Still, declining yields are a problem for many retirees. In 2002, a 10-year "AAA" muni bond offered an annual yield of 4%, which means a $1 million investment once produced a tidy income of $40,000 per year. "Fast-forward to today, and the yield on a similar high-quality bond is about 1.90% or $19,000 a year," says Sherman. "The investor is asking: Where am I going to find yield?"

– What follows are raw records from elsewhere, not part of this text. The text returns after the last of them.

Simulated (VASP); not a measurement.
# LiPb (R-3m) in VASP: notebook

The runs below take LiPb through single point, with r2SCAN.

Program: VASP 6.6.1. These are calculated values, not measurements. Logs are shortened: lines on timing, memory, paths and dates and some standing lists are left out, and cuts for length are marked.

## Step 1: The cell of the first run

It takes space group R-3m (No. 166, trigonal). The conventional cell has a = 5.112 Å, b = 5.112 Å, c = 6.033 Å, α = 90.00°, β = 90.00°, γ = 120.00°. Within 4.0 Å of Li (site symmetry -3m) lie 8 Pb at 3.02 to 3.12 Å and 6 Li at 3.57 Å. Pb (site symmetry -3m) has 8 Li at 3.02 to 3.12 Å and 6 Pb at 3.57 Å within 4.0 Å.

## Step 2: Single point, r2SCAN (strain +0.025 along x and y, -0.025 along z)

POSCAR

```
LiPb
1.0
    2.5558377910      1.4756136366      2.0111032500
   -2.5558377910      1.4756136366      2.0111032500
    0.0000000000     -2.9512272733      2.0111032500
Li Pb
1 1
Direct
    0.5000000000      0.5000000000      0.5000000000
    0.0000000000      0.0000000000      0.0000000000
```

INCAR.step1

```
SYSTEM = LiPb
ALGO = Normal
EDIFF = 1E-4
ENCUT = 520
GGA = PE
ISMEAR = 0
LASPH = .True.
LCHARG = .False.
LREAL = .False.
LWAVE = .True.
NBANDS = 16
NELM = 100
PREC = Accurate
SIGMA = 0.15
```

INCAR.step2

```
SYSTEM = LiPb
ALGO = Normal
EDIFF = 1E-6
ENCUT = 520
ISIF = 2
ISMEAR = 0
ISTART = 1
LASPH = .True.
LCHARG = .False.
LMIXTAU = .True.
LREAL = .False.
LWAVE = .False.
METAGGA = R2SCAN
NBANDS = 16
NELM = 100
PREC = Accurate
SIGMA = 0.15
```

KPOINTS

The quest for yield can be measured in the flood of cash into high-yield bonds at the rate of $210 million a week, notes James T. Colby III, Van Eck Global's chief municipal strategist. But it is a little worrying that, according to investment bank underwriter Siebert Brandford Shank & Co., five of the six states catching the most fund flows in June were some of the largest debtors struggling with unfunded obligations: New York, New Jersey, California, Florida and Illinois. (In 2010, New Jersey was the first state to be sued by the SEC for hiding its true financial condition from bond investors.) On May 31, Colby wrote in his weekly "Muni Nation" column, somewhat tongue-in-cheek: "End of May, don't go away," a twist on the popular equity market advice, "Sell in May and go away." It was a subtle suggestion that you shouldn't take your eye off your muni investments.

"There's going to be still good demand for munis and the relative value that munis represent versus other asset classes," says Colby, who manages five Van Eck muni ETFs. They look good, he says, next to high-volatility equities and low-return money market funds. "The question is, what do you do for yield, where do you go?" The Market Vectors High-Yield Muni ETF he manages (HYD) had a 12-month yield to date of 5.21% as of July 30, according to Morningstar.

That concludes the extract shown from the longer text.